Out of order write visibility can cause DCLP to fail. Remember, that
pInstance = new Singleton; does the following:
(1) Allocate memory (via operator new) to hold the Singleton object.
(2) Construct the Singleton object in the memory.
(3) Assign to pinstance the address off the memory.
Now suppose, processor A does these steps in this order. Processor B sees
the result of (3) before the result of (2), therefore goes on to use the
Singleton object as it would be initialized. (It is, but the cache was not written out yet.)
C++ offers no guaranties that how different threads see the phenomenon above.
Some libraries, like POSIX offers some guaranties.
Java memory model was revised to offer guaranties. Download the latest
documentation from http:
The visibility problems described above can be prevented via the use of
memory barriers. Barriers are instructions that constraint the reads and
writes to allow readers and writers to develop some consistent strategy
on memory usage.
Readers use an acquire barrier to prevent subsequent source code memory
accesses moving before the barrier.
Writers use a release barrier to prevent prior source code memory access
moving after the barrier.
Then one can use a protocol of release/acquire. The release changes the
state of memory and the acquire guaranties that the reader see the new
state. Compilers may not reorder reads and writes that violates memory
barrier semantics. Runtime systems and hardware may also not violate that.
Singleton *Singleton::instance()
{
Singleton *temp = pInstance;
Perform acquire;
if ( 0 == temp )
{
Guard<Mutex> guard(lock_);
if ( 0 == pinstance )
{
temp = new Singleton;
Perform release;
pinstance = temp;
}
}
return pinstance;
}
Problem: memory barriers are not implemented on every hardware so
the code above is not portable.
Rule for Avoiding Memory Visibility Problems
Shared data should be accessed only if one of the following is true:
- The access is inside a critical section.
For communication via message passing, these protocols are followed:
(1) Read ready flag; perform acquire; read message.
(2) Write message; perform release; write ready flag.
DCLP effectively uses message passing:
pInstance is the ready flag: if it is not null, then "ready".

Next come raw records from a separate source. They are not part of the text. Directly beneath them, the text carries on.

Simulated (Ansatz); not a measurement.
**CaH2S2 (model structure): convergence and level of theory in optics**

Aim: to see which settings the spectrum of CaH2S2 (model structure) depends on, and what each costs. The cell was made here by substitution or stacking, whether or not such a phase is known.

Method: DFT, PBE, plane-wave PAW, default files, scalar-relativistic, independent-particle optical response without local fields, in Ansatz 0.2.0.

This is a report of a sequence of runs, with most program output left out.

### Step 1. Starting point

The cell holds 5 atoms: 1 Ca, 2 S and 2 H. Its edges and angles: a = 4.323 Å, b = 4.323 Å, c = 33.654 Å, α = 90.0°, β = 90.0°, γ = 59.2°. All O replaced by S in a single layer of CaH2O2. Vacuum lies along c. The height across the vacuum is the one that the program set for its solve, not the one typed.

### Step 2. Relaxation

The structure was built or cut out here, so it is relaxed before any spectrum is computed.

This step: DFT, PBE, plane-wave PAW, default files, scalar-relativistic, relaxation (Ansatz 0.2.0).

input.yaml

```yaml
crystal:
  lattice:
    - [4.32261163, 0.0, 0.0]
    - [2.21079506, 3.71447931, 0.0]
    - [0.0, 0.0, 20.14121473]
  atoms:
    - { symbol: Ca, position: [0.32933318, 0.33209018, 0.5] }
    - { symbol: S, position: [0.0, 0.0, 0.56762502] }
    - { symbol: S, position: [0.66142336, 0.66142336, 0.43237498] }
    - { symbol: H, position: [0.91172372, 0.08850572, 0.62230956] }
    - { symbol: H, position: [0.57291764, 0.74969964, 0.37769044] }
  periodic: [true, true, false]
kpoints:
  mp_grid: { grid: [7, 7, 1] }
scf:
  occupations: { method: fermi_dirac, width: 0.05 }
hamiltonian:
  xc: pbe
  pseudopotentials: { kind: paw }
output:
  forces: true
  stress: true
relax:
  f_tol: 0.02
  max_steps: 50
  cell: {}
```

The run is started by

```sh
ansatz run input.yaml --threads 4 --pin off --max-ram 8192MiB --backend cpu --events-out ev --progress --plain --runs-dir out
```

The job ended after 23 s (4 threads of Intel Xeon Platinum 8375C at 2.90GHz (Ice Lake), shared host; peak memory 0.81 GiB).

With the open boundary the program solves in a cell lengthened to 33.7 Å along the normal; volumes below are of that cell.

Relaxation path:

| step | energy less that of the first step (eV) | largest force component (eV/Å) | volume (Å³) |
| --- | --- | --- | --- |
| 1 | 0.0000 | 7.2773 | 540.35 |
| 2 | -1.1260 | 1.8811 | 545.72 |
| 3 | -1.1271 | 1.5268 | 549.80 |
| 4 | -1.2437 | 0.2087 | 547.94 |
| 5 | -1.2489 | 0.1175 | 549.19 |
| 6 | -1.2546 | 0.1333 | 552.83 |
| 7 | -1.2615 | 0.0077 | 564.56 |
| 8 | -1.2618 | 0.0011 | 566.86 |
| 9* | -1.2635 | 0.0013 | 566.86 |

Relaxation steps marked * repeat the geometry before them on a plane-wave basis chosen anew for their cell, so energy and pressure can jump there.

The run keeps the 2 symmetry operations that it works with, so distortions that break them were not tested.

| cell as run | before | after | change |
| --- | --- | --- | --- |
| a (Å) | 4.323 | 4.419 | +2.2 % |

pInstance itself is the message.
Singleton *Singleton::instance()
{
Singleton *temp = pInstance;
Perform acquire;
if ( 0 == temp )
{
Guard<Mutex> guard(lock_);
if ( 0 == pinstance )
{
temp = new Singleton;
Perform release;
pinstance = temp;
}
}
return pinstance;
}
This is the correct messaging protocol.
Locks as Barriers
It is critical, that guard is initialized before the second if statement.
Why the following is never happened:
if ( 0 == temp )
{
if ( 0 == pinstance )
{
Guard<Mutex> guard(lock_);
temp = new Singleton;
Threading libraries ensure that lock acquisition includes the moral
equivalent of an acquire, and lock release includes the equivalent
of a release.
Singleton *Singleton::instance()
{
Singleton *temp = pInstance;
Perform acquire;
if ( 0 == temp )
{
Guard<Mutex> guard(lock_);
Perform acquire;
if ( 0 == pinstance )
{
temp = new Singleton;
Perform release;
pinstance = temp;
}
Perform release;
}
return pinstance;
}
Thus locks provide us a portable way to insert memory barriers.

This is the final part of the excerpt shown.